And so we do have a very good idea about just how quickly some of these transitions took place.
Wow. So you can do that today. You can go and get ice cores from Greenland and that's almost undisturbed natural resources that can tell you the speed of the changing climate and I guess give you more of a sense, an environmental record of what happened at that time.
It's a great sort of archive, if you like. It's a great benchmark for understanding how climate change in this part of the Northern Hemisphere happened. And because Britain is, you know, really quite close in that part of the North Atlantic, we can actually see the major transitions as we come out of the last glacial maximum.
the rapid warming into the late glacial interstitial, and then some of the subsequent oscillations, the climatic fluctuations that we see, we can actually see that evidenced on land in Britain.
Let's focus first of all on that first great warming period, Danielle. If it is pretty rapid that it happens, how does this affect those animals that had adapted to survive on that far edge of the hospitable world?
So at that time, you would see a retreat of some of the species that had been adapted to very cold conditions. So things like mammoths begin to contract their range back to Siberia. During the late glacial interstitial in Britain, you do get other species that are cold adapted that still hang on. So things like reindeer are still regularly present.

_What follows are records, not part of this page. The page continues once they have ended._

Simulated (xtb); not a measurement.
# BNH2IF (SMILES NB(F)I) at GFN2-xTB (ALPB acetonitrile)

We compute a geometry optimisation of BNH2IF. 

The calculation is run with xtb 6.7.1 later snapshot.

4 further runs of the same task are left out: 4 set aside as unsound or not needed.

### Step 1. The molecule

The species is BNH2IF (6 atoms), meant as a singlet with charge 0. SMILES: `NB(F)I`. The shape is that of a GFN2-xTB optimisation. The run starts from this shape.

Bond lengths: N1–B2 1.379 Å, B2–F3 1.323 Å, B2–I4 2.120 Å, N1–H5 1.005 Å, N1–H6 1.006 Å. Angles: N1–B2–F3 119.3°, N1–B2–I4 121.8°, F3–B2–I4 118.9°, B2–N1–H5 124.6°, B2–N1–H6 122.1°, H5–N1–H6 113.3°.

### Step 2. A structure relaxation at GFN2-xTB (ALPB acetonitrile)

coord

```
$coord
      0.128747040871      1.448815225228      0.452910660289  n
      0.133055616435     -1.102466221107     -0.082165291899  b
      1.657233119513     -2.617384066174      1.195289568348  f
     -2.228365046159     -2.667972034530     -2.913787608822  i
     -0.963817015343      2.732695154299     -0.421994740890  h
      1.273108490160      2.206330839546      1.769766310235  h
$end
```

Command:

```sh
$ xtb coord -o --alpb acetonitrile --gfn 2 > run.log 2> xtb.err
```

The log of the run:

But because of the warming event that we see, we get other types of herbivores in particular coming in. At first, things like horse and then subsequently red deer. We get a real mix of species at that time though. For example, in the cave sites that we're working in in Somerset, we get both species that are today indicative of cold climate conditions. For example, things like collared lemmings.
Those are mixed in with other small mammal species that require more temperate but also some kind of vegetation cover as well. These might be things like wood mice, for example, or common shrews.
These are small mammals that we think are probably able to eke out an existence in some of these very deep limestone gorges, particularly where there are more shrubby habitats or even trees that are growing there.